Billy Walters in a screen shot from Youtube of a 60 Minutes interview from 2011
Lexington, KY – William ‘Billy’ Walters, a famed Las Vegas bettor and chairman of the company that recently acquired the Glenn Auto Group, is facing FBI and SEC scrutiny for alleged insider trading involving billionaire and Wall Street raider Carl Icahn and superstar golfer Phil Mickelson according to a report Walters rebuffs that first appeared in the Wall Street Journal late Friday.
The Journal's report states Walters, Mickelson and Icahn were being investigated for stock deals made by Walters and Mickelson in the days before Icahn attempted to take control of Clorox in a stock deal in mid-2011.
That was news to Walters, he said in an interview Saturday morning with Business Lexington.

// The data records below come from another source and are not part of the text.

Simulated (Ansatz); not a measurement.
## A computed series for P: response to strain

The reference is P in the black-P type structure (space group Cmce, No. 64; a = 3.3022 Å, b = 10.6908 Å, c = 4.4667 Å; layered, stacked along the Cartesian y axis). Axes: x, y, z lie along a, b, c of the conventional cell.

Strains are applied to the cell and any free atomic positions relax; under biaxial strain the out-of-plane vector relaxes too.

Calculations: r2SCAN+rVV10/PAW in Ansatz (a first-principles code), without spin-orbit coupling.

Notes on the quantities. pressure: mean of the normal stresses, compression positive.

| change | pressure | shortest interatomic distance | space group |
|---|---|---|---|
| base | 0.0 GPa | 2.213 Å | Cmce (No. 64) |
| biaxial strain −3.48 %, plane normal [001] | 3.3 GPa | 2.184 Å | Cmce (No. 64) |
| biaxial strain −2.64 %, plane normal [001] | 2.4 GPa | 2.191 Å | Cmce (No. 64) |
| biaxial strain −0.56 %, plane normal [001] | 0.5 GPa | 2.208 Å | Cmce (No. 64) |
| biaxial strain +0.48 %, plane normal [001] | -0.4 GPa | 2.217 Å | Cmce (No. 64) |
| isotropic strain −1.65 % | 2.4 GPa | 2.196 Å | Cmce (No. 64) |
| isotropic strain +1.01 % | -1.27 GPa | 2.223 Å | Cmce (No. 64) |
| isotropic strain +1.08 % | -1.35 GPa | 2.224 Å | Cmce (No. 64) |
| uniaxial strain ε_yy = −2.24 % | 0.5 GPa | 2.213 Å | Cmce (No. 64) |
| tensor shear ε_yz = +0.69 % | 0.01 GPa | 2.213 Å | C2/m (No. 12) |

"It’s real simple, I haven’t been notified by anybody I’m under any kind of investigation either with a letter, a contact, a phone call, an attempted interview, nothing," he said in a phone interview. "I’m not involved in any insider trading, I’ve never been involved in any insider trading."
"It’s obvious what this is, it’s Carl Icahn and Phil Mickelson and Billy Walters and they wrote a story that a lot of people are going to read," he said.
Walters’ Las Vegas-based Walters Group incorporated in Kentucky in 2004 in a venture that went on to own what has most recently been known as Wildcat Ford on Nicholasville Rd. and Freedom Dodge and added the Glenn Auto Group earlier this year. The May edition of Business Lexington featured an article on the group’s purchase of the Glenn name and its associated dealerships.
The local auto dealerships have leadership in Lexington operating the lots, including the long time owners of Glenn Cyrus Dicken, Sr. and Cyrus Dicken, Jr. who are both still invested and board members of the Lexington branch of the ownership group.
"My business in Lexington is extremely important to me, my reputation is even more important to me," said Walters who is involved in many lines of business including a total of 21 car dealerships as well as golf courses.
"I have a partner [in Lexington] who runs everything," he said.
"They manage the day-to-day aspects of the dealerships 365 days a year; I don’t manage the day-to-day stuff in those dealerships," he said.
In a January 2011 report, CBS’s 60 Minutes profiled Walters, a Munfordville, Ky. native stating: “It’s hard to find anyone better at winning than Billy Walters,” in reference to his proclivity to take the Las Vegas sports books for millions on any given day.
The show quoted Las Vegas odds-maker Kenny White as calling Walters “the most dangerous sports bettor in the history of Nevada, the history of the world.”
The report stated that in addition to betting upwards of $2 million on NFL Sundays, Walters owned multiple golf courses in Las Vegas, a city CBS stated he moved to in 1980 following a bookmaking conviction in Kentucky.
The Lara Logan 60 Minutes report was capped with a discussion of Walters’ fear and distrust of Wall Street.
“His distain for Wall Street is one of the reasons Billy Walters decided to talk to us. A chance, he said, to make the point that the gambling world is not as shady as most people think,” CBS’s Logan said in her report.
“I ran into a lot of bad guys, a lot of thieves, they’d steal the Lord’s Supper. But I can tell you percentage-wise, I ran into many more with suits and ties on than I have with the gamblers,” Walters told 60 Minutes.
Logan followed Walters’ statement by asking: “So you would say the hustler from Vegas got hustled by Wall Street?”
“No doubt about it,” Walters replied.